Yes, Germany increased its renewable share of electricity consumption between 2004 and 2013 from 9.4 percent to 25.6 percent. The share of total energy consumption is around 11 percent.

But despite the increase in solar and wind power, Germany is likely to miss its 2020 target to reduce its greenhouse gas emissions by 40 percent.

"In reducing our greenhouse gases, we are not as successful as we are with the increase in renewable energy," said Gerd Rosenkranz, senior associate at German think-tank Agora Energiewende, named after Germany's energy transition process.

Annual greenhouse gas emissions in Germany (Photo: Clean Energy Wire)

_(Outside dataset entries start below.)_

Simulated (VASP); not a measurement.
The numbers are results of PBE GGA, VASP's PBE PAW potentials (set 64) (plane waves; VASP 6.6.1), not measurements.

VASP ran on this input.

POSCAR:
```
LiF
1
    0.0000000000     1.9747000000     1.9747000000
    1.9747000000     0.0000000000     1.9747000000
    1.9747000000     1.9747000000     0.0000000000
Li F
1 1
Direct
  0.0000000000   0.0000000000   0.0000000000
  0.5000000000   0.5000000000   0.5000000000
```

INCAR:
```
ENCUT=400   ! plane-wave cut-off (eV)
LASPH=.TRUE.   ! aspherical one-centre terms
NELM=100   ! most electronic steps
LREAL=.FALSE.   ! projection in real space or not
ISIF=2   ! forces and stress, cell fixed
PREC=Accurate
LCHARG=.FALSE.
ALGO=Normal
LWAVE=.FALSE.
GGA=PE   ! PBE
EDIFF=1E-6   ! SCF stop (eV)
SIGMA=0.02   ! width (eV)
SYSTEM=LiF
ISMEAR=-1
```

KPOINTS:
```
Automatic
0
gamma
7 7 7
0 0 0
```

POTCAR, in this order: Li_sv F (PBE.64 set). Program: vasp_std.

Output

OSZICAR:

Rosenkranz spoke to journalists at a recent seminar organised by Clean Energy Wire, a non-profit group. Both institutions are funded by the two same foundations: Mercator and the European Climate Foundation.

In January, Agora Energiewende published a plan to end coal power generation in 2040. Coal is the most polluting of the fossil fuels.

"Ultimately, there is no alternative to the phasing out of coal power if Germany is to fulfil its climate goals," the report said.

The report came just months after the UK announced the end of coal-fired power plants by 2025 (unless the experimental carbon capture and storage technique can be applied).

About 24 percent of Germany's total energy consumption comes from brown coal and hard coal.

Energy mix in Germany (Photo: Clean Energy Wire)

But the political focus of the Energiewende, or energy transition, had always been more on getting rid of nuclear power than on reducing carbon emissions.

Some trace Germany's anti-nuclear power sentiment back to World War II, and to the strong post-war opposition against producing nuclear weapons.

But it took the political elite a while to catch up with the anti-nuclear power activists, whom Helmut Kohl in the late 1970s called "reactionaries".

"They are opposed to progress," said the centre-right politician, who later spent 16 years as chancellor.

The 1986 accident at the Chernobyl nuclear power plant strengthened the anti-nuclear movement, some members of whom later went on to gain positions of power in the centre-left/left coalition government of chancellor Gerhard Schroeder. In 2000, his government announced it would phase out nuclear energy.

For a brief period after Angela Merkel took over as chancellor, the nuclear phase-out seemed in danger. Her centre-right government tried to extend the life of some nuclear power plants.

"Then came Fukushima," said Rosenkranz, referring to the Japanese nuclear accident in 2011.

"It became clear that a party with a pro-nuclear attitude could never win a German election again. The first one who understood this was Angela Merkel."

Merkel immediately shut down eight nuclear power plants and set the final date for complete phase-out at 2022.

The second phase-out was supported by 85 percent of MPs in a vote in 2011.

"The fifteen percent who did not support it wanted a faster Energiewende, and not a slower one. All parties wanted the nuclear phase-out," said Rosenkranz.

Of course, Germany needed alternatives for the nuclear power plants that were being shut down.

It embraced solar and wind power.

Between 2004 and 2013, Germany increased its share of green electricity consumption from 9.4 percent to 25.6 percent.

Evolution of Germany's electricity production (Photo: Clean Energy Wire)

But while in other European nations an increase of "renewables" usually correlates with a decrease in greenhouse gas emissions, Germany's annual volume of carbon emissions increased in 2012 and 2013, as coal production replaced some of the reduced nuclear power.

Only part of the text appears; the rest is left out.